--------------
Aims and Scope
--------------

The goals and framework of urban computing result in four folds of challenges in the context of data mining:

Adapt machine learning algorithms to spatial and spatio-temporal data: Spatio-temporal data has unique properties, consisting of spatial distance, spatial hierarchy, temporal smoothness, period and trend, as compared to image and text data. How to adapt existing machine learning algorithms to deal with spatio-temporal properties remains a challenge.

Combine machine learning algorithms with database techniques: Machine learning and databases are two distinct fields in computing science, having their own communities and conferences. While people from these two communities barely talk to each other, we do need the knowledge from both sides when designing data analytic methods for urban computing. The combination is also imperative for other big data projects. It is a challenging task for people from both communities to design effective and efficient data analytics methods that seamlessly and organically integrate the knowledge of databases and machine learning.

Cross-domain knowledge fusion methods: While fusing knowledge from multiple disparate datasets is imperative in a big data project, cross-domain data fusion is a non-trivial task given the following reasons. First, simply concatenating features extracted from different datasets into a single feature vector may compromise the performance of a task, as different data sources may have very different feature spaces, distributions and levels of significance. Second, the more types of data involved in a task, the more likely we could encounter a data scarce problem. For example, five data sources, consisting of traffic, meteorology, POIs, road networks, and air quality readings, are used to predict the fine-grained air quality throughout a city. When trying to apply this method to other cities, however, we would find that many cities cannot find enough data in each domain (e.g. do not have enough monitoring stations to generate air quality data), or may even not have the data of a domain (like traffic data) at all.
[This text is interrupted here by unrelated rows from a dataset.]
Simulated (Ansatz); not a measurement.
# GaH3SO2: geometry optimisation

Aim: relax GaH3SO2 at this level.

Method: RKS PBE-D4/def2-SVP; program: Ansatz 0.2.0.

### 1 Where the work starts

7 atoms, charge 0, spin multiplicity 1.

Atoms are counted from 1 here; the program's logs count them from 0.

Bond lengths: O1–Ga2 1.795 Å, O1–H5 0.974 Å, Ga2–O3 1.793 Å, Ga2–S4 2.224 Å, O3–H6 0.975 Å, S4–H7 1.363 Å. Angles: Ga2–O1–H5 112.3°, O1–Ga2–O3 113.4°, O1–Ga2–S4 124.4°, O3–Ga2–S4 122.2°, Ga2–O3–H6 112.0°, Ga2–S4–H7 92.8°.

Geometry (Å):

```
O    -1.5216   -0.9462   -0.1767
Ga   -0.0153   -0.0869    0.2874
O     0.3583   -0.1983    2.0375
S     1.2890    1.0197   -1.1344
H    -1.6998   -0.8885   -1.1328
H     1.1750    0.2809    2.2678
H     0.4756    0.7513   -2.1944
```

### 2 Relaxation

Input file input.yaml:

Interactive visual data analytics: Data visualization is not solely about displaying raw data and presenting results, though the two are general motivation of using visualization. Interactive visual data analytics becomes even more important in urban computing, seamlessly combining visualization methods with data mining algorithms as well as a deployment of the integration on a cloud computing platform. It is also an approach to the combination of human intelligence with machine intelligence. The interactive visual data analytics also empower people to integrate domain knowledge (such as urban planning) with data science, enabling domain experts to work with data scientist on solving a real problem in cities.

------------------
Topics of Interest
------------------

Topics of interest include, but not limited to, the following aspects :

- Data mining for urban planning and city configuration evaluation

- Mining urban environmental, pollution, and ecological data

- Knowledge discovery from sensor data for saving energy and resources

- Data mining for sustainable and intelligent cities

- Urban sensing and city dynamics sensing

- Knowledge fusion from data across different domains

- City-wide traffic modeling, visualization, analysis, and prediction

- City-wide human mobility modeling, visualization, and understanding

- City-wide intelligent transportation systems

- Anomaly detection and event discovery in urban areas

- Mining urban economics

- Social behavior modeling, understanding, and patterns mining in urban spaces

- City-wide mobile social applications in urban areas

- Location-based social networks enabling urban computing scenarios

- Smart recommendations in urban spaces

- Intelligent delivery services and logistics industries in cities

- Mining data from the Internet of Things in urban areas

- Managing urban big data on the cloud

- Interactive visual data analytics for urban computing

- Federated learning for urban computing

---------------------
Submission Guidelines
---------------------

We invite two kinds of submissions:

Full research papers – up to 9 pages (8 pages at most for the main body and the last page can only hold references)
Vision papers and short technical papers - up to 5 pages (4 pages at most for the main body and the last page can only hold references)

All manuscripts should be submitted in a single PDF file including all content, figures, tables, and references, following the new Standard ACM Conference Proceedings Template.

For LaTeX users: unzip acmart.zip, make, and use sample-sigconf.tex as a template; Additional information about formatting and style files is available online at https://www.acm.org/publications/proceedings-template.

Papers should be submitted to https://easychair.org/conferences/?conf=urbcomp2020 .

Paper submissions need to include author information, it is not double-blinded.

Each paper will be assigned to two reviewers for a peer review.

------------------------------
Awards and Journal Publication
------------------------------

We will set one best paper award according to the review results and presentation of a paper.